Hi,
I am trying to read a table with a field to store hyperlinks (to Word documents in my local computer). I am trying to extract all the text from each Word doc and save it to a new field. Is this possible?
Thank you,
Muyi
Alteryx cannot read Word documents, because they are not really a "data file".
You could write some Python code to extract the text and then process that. What is in the documents that you're trying to extract ?
You might have some luck with this workflow on the Alteryx Public Gallery: https://gallery.alteryx.com/#!app/Word-DocX-Parser/5cafb0b08a93370e40222b9c
It can take a directory of word documents and extract the text from them. No Python at all actually! It reads in values from the XML behind the scenes of the files.
Thank you @BrandonB ! This is life saving!

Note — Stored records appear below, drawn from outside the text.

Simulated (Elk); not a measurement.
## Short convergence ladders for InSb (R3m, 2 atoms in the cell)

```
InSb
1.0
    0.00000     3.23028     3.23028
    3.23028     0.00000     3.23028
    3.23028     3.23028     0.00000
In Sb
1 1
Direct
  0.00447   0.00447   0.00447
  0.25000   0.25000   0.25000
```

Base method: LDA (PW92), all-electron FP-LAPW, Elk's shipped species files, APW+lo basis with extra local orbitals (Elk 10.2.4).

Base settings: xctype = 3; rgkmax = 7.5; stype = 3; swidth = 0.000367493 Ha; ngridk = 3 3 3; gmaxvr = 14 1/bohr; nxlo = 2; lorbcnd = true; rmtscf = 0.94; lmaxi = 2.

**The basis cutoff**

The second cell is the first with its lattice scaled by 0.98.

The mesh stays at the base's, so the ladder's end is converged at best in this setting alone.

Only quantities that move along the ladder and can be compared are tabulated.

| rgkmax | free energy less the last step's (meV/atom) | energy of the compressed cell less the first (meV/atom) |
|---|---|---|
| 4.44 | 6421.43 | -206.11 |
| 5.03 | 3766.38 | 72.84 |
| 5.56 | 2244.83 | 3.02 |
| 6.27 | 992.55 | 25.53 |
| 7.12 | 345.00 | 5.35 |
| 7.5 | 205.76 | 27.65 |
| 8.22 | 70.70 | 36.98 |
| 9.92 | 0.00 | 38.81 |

I successfully parsed some (20 out of 190) documents but failed to open the rest. They are all in the same folder. I have made sure those files are closed. Do you know the possible reasons?
Error: Parse DocX Batch (7): Record #168: Tool #19: Unable to open archive: T:\T_E_FILES\Construction Section\STP\current\21-permits\21-3801.doc
Muyi
So are they DOC or DOCX ? The difference between the 2 file formats is huge and probably why the logic is failing
They are all doc (97 - 2003 document).